This historical war movie was written, directed, and produced by Oscar winner Steve McQueen (Shame, 12 Years a Slave, Widows.) Blitz follows the journey of a young English boy (Elliot Heffernan, in his feature film debut) who is evacuated from London during World War II, and opts to run away in an attempt to reunite with his mother (Saoirse Ronan). The film opened in select theaters on November 1, and after a three-week theatrical run, began streaming on Apple TV+ today. The movie is free to stream for Apple TV+ subscribers.

Also starring, Harris Dickinson, Benjamin Clementine, Kathy Burke, Paul Weller, and Stephen Graham, Blitz is a fictional movie that is built atop of a lot of real-life historical context. Read on to learn more about the Blitz true story, and the history of the real London Blitz.

BLITZ, from left: Elliott Heffernan, director Steve McQueen, on set, 2024
Photo: Parisa Taghizadeh / © Apple TV /Courtesy Everett Collection

Is Blitz based on a true story?

Blitz is not based on a true story, in the sense that none of the characters in the film are based on any real-life person. According to a Deadline interview with Steve McQueen, the director was inspired by an old WWII photograph of a black boy waiting at a train station with a suitcase, which was the jumping-off point for his main character, George (played by Elliott Heffernan).

“It started with a photograph of a boy that I found during my research for Small Axe of a Black child being evacuated, with a cap and a suitcase,” McQueen explained. “I wanted to know who he was. I felt so protective of him when I saw that photograph. He was just a sweet little boy. But the contrast is, he’s in the environment of war.”
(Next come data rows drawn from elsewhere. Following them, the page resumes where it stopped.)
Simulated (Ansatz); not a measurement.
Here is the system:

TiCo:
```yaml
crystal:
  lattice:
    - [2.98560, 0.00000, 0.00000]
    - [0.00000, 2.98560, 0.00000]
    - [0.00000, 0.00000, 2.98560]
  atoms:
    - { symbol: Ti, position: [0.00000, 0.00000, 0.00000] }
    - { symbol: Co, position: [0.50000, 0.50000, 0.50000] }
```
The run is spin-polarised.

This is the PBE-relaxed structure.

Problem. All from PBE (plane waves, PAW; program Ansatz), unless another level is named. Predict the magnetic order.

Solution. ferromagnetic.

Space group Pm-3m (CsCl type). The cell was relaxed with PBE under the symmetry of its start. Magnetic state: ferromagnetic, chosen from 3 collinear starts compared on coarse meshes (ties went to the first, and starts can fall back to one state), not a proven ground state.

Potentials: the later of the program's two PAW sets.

However, everything about George’s life, family, and the incredible journey he takes on his way back home, was invented for the movie. Rita, the character played by Saoirse Ronan, is also fictional, though it is true that, in general, women worked in factory jobs making bombs, while the men were at war.

That said, Blitz is based on a true story in the sense that “The Blitz” was a real thing that happened, when German forces spent eight months bombing London during World War II, from September 1940 to May 1941. Civilians were forced to use the London Underground as a makeshift bomb shelter, over two million houses were destroyed or damaged, and over 40,000 civilian lives were lost. Thousands of children were evacuated out of London.

Homeless children sit in front of their wrecked home, in London's East End during the blitz of World War Two 1940.
Homeless children sit in front of their wrecked home, in London’s East End during the blitz of World War II, 1940. Photo: Universal History Archive/Universal Images Group via Getty Images
Londoners sheltering in an underground station during an air raid, 1940.
Londoners sheltering in an underground station during an air raid, 1940. Photo: Bert Hardy/Getty Images

Even though the characters are not based on real people, McQueen did a lot of research in an effort to accurately depict London during the Blitz of 1940 and 1941. When asked in an interview with Awards Watch what he discovered in his research that he felt compelled to include in the film, McQueen replied, “Everything.”

“Everything, from the fire hose, understanding the mechanisms that the firemen had, to the sort of apparatus they had to deal with,” McQueen said. “The fact that the fire hoses were made out of canvas, they leaked the brass nozzles that they couldn’t control the water pressure. All the way through to the Cafe de Paris and people’s fingers being sort of cut off for jewelry and the Cafe de Paris before the explosion, with decadence.”

McQueen added that there is at least one character in the film based on a real person, and that is Mickey Davis, a little person who was well-known in East London in WWII, who is played in the movie by actor Leigh Gill.

English actor Leigh Gill poses on the red carpet upon arrival to attend the Premiere of the film "Blitz" during the 2024 BFI London Film Festiva
English actor Leigh Gill poses on the red carpet upon arrival to attend the Premiere of the film “Blitz” during the 2024 BFI London Film Festival. Photo: HENRY NICHOLLS / AFP)

“Mickey Davis, this small gentleman who was one of the architects of the NHS [Britain’s National Health Service] who basically created these shelters,” McQueen said. “An American journalist went to Mickey’s shelter, and she said this is the first time she’s ever seen democracy in actual action.”

Another real person who is, very briefly, depicted in the movie is Ken “Snakehips” Johnson (played by actor Devon McKenzie-Smith), a black, 26-year-old big band leader who was killed—along with at least 33 other people—while he was performing at the Café de Paris, London, when it was hit by a German bomb. McQueen imagines a lively performance scene at the Café de Paris moments before the bomb, and then depicts the aftermath, when the dead bodies were looted for their jewelry.

“What was interesting about it, for me, doing the research, [was] this wealth of this beautiful rich world,” McQueen told Awards Watch. “I was diving into the world, this actually happened and I’ve never seen it. I think we know more about the Tudors in the UK than we know about the Blitz.”